Closed tlively closed 2 years ago

tlively commented 4 years ago

One of the primary goals of the GC proposal is to enable seamless interop with JS, so it needs to be implementable in JS engines. But so far it is unclear whether the design of the GC proposal should be constrained to use mechanisms already present in JS engines or if it should allow for different styles of engines to make different object layout and optimization choices. On the one hand, the more the proposal differs from how JS engines work, the less likely it is to be acceptable to Web engines. On the other hand, many non-Web VMs would be able to take advantage of a design that makes fewer assumptions about specific implementation strategies.

One example where this problem has come up is in #119. @rossberg makes arguments based on what JS engines do:

in production engines, type descriptors, as used by the GC and for other purposes, tend to be represented as separate heap objects. For example, in existing Web engines...

While @RossTate argues that baking these assumptions into the GC design is limiting:

That is a particular implementation strategy with alternatives that language implementations choose between depending on how they expect the tradeoffs to apply to their application... All in all, there's a wide variety of implementation strategies for reified downcasting, and building in a particular one would seem to be counter to WebAssembly's design philosophy.

That's just one example, but I've noticed this disagreement causing friction in many discussions. To what extent should we consider and allow for implementation strategies not used by JS engines? Should it further be a goal for the proposal to allow for multiple implementation strategies so that engines and languages can individually make their own complexity/performance trade offs, or is ok to design around a single assumed implementation strategy because we also want portable performance?

ajklein commented 4 years ago

Practically speaking, since Web VMs are major stakeholders in WebAssembly, it seems expected and reasonable to me that their implementation concerns should influence the design of Wasm GC. Note that the exchange you quoted regards a piece of the MVP design that was explicitly influenced by feedback from V8's implementation work (see #91); in my view, this is the process working-as-intended.

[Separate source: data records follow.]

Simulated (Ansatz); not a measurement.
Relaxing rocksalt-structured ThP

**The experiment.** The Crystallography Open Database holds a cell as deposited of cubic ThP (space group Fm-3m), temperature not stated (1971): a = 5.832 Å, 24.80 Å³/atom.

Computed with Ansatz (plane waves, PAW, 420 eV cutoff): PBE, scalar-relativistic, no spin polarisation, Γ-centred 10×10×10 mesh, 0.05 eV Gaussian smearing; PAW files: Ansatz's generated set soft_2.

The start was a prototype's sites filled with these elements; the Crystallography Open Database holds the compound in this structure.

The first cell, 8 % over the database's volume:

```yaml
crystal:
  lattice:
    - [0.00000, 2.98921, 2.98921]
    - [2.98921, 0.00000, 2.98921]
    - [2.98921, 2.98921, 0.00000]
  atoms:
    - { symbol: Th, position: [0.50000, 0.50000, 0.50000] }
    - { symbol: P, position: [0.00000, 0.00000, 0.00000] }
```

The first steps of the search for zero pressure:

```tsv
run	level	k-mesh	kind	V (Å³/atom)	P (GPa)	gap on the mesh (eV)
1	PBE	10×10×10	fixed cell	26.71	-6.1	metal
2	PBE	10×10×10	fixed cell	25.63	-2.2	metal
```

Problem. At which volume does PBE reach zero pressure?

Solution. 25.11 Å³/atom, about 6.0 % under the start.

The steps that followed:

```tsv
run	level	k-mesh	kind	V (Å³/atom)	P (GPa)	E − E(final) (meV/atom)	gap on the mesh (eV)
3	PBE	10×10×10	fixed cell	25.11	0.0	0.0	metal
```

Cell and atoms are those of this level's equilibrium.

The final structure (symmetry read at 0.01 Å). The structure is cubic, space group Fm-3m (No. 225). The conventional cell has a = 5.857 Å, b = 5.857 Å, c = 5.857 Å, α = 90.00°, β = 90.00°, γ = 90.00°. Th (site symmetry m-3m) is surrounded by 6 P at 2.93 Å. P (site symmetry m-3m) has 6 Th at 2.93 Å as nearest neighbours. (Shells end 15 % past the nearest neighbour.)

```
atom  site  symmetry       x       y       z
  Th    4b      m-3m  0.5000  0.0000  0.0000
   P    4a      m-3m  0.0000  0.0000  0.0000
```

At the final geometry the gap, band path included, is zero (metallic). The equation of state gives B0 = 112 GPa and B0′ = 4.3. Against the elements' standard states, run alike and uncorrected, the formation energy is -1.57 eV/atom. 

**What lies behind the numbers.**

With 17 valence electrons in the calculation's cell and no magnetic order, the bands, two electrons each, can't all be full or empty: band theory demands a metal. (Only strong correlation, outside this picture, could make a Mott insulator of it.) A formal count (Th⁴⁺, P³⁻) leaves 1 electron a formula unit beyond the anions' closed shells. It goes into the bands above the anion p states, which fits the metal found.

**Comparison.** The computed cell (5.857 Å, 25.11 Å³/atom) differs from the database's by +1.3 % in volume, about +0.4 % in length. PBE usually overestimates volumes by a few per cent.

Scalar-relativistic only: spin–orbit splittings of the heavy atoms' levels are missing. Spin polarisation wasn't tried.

While there's certainly a balance to be had between considering existing implementation constraints and hypothetical implementations, concrete implementation feedback is one of the most effective ways I've seen in the web standards world of making progress, and I wouldn't want to see implementation feedback from web VMs discounted.

tlively commented 4 years ago

Certainly JS engine feedback is extremely valuable in figuring out the details of any particular proposal, and I wouldn't want to see that feedback discounted either. This question is more about the broader discussion we've been having about alternative designs and what the goals of the GC proposal should be. The GC proposal must allow for the implementation strategies that Web engines will want to use, but it's unclear whether it should, may, or should not allow for additional standard implementation strategies as well. Our lack of consensus on this point is slowing us down.

For example, Web engines may not want to use complex pointer-tagging schemes, but a non-Web engine may have no problem using such schemes if they were good for performance and the proposal allowed toolchains to request them. In this case, should we 1) try to include the pointer-tagging schemes idea in the design (possibly post-MVP) to improve peak performance on the non-Web engine, or 2) reject the pointer-tagging schemes idea because Web engines won't use it and it makes the proposal more complex. Until we have consensus on a design principle to guide that decision, there's no way folks on either side of the issue can possibly reach an agreement.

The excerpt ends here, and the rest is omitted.